Friday, June 22, 2012

Google Doodles for Alan Turing, the father of computer science

If you go to the Google homepage today, you will see the belt of binary that will eventually spell out the word 'Google' (note, the interactivity doesn't seem to work in all browsers). The Doodle is made in honour of Alan Turing, the English mathematician and computer scientist who has been widely known as the father of computer science and artificial intelligence. Turing was born on the 23rd of June in 1912 in London. His father was a member of the Indian Civil Service and Turing was actually conceived while his parents were in Orissa. However, his parents wanted their children to grow up England and therefore returned to give birth. Turing's father's civil service was still active afterwards and throughout Turing's childhood, his father travelled frequently between England and India.


Google Doodles for Alan Turing and his algorithms

Since he was young, Turing displayed signs of being a genius, particularly with mathematics and science. However, at one of the schools that Turing went to as an adolescent, he wasn't as respected as the other schools he had gone to because this school discounted the value of science and stressed the importance of learning the classics. Turing overcame this challenge and continued to educate himself in the fields that he enjoyed studying. For college, Turing went to Kings College in Cambridge where he studied mathematics. In 1931, Turing worked on what would later be called the Turing machine. He proved that any such machine would be able to make mathematical computations if they were presented as algorithms. These machines are till this day used in the study of computer science.

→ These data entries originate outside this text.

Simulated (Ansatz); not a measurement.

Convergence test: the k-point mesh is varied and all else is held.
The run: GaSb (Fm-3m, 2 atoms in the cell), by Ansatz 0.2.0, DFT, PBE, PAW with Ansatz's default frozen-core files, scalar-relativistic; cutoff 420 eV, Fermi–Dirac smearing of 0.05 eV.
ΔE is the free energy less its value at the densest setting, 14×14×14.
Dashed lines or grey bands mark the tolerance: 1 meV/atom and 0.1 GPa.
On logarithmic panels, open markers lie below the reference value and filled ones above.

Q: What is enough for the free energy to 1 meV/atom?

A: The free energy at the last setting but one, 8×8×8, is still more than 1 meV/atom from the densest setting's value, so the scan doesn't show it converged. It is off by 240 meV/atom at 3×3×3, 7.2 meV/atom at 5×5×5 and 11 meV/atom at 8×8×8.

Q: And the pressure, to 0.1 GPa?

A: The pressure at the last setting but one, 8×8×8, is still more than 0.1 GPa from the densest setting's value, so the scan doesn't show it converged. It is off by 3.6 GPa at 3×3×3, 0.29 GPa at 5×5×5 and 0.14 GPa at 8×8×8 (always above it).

During the Second World War, Turing also served as a German code breaker in England. During his time doing that, he and fellow mathematician Gordon Welchman suggested a code breaking machine that was superior to the Polish machine they were using at the time. The first machine of its type, called the bombe, was installed in March 1940 and more than two hundred such bombes were in operation by the end of the war. In 1952, Turing was arrested for homosexuality, which in England was considered gross indecency under Section 11 of the Criminal Law Amendment Act 1885. Turing was given the choice of imprisonment or chemical castration (being injected with female hormones) and he chose the latter. This conviction stripped him of his security clearance with the British government and his work in computing with the government had to stop. In 1955, Turing was found dead and an autopsy revealed cyanide poisoning.